Martinis: Shaken, and Stirred
“I’ve never tasted anything so cool and clean…They make me feel civilized,” Ernest Hemingway once pronounced in A Farewell to Arms. He was talking about the martini. It’s true – a great martini is the height of happy hour civilization. Or at least a civilized happy hour. (Coincidentally, today has been declared Nation Martini Day.)
This classic cocktail with the power to make anyone feel glamorous — think Nick and Nora Charles and of course, Mr. Bond — has been the drink we now know and love. Its origins are muddled at best: Many believe the martini originated in northern California during the Gold Rush (perhaps in the town of Martinez); others swear it all began in 1906 with bartender Martini di Arma Taggia when he served John D. Rockefeller an “unfamiliar concoction” at the Knickerbocker Hotel in New York City. Kind of like the East Coast/West Coast rap debate. The two recipes differ in that one calls for maraschino liquor and a slice of lemon while the other prescribes a splash of orange bitters.
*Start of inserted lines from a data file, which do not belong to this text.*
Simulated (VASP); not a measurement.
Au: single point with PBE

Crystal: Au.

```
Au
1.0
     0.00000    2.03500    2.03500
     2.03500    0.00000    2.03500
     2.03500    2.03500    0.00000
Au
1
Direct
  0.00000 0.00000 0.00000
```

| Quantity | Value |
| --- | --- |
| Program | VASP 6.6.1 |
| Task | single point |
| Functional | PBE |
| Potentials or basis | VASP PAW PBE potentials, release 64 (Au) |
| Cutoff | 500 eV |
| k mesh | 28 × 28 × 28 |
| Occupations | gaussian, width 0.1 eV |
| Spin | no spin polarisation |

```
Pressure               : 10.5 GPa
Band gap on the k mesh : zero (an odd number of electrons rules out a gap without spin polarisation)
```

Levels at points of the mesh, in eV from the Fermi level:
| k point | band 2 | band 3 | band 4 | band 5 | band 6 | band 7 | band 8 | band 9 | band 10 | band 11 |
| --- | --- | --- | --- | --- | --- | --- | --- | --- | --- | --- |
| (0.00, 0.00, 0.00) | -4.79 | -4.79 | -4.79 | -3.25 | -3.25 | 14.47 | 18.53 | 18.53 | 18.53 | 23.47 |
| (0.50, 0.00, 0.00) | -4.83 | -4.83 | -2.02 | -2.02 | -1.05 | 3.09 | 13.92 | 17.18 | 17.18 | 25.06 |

Whichever coast it hailed from, it’s evolved over time. A quick google search reveals endless iterations on the drink: saketini, golf martini, bikini martini, Bronx martini…the list goes on. And that’s before you get down to shaken or stirred, straight up or on the rocks, dirty with extra olives or a curled lemon twist. So many choices, even Bond himself would feel overwhelmed, though the spy only drank his martinis “shaken, not stirred.” We turned to expert James Atwood from The Tower Bar in Los Angeles, who shared the most classic of recipes with us.
Today, we will faithfully follow the Tower Bar’s recipe:
2 oz. of gin or vodka, a dry vermouth rinse, stirred or shaken and served up.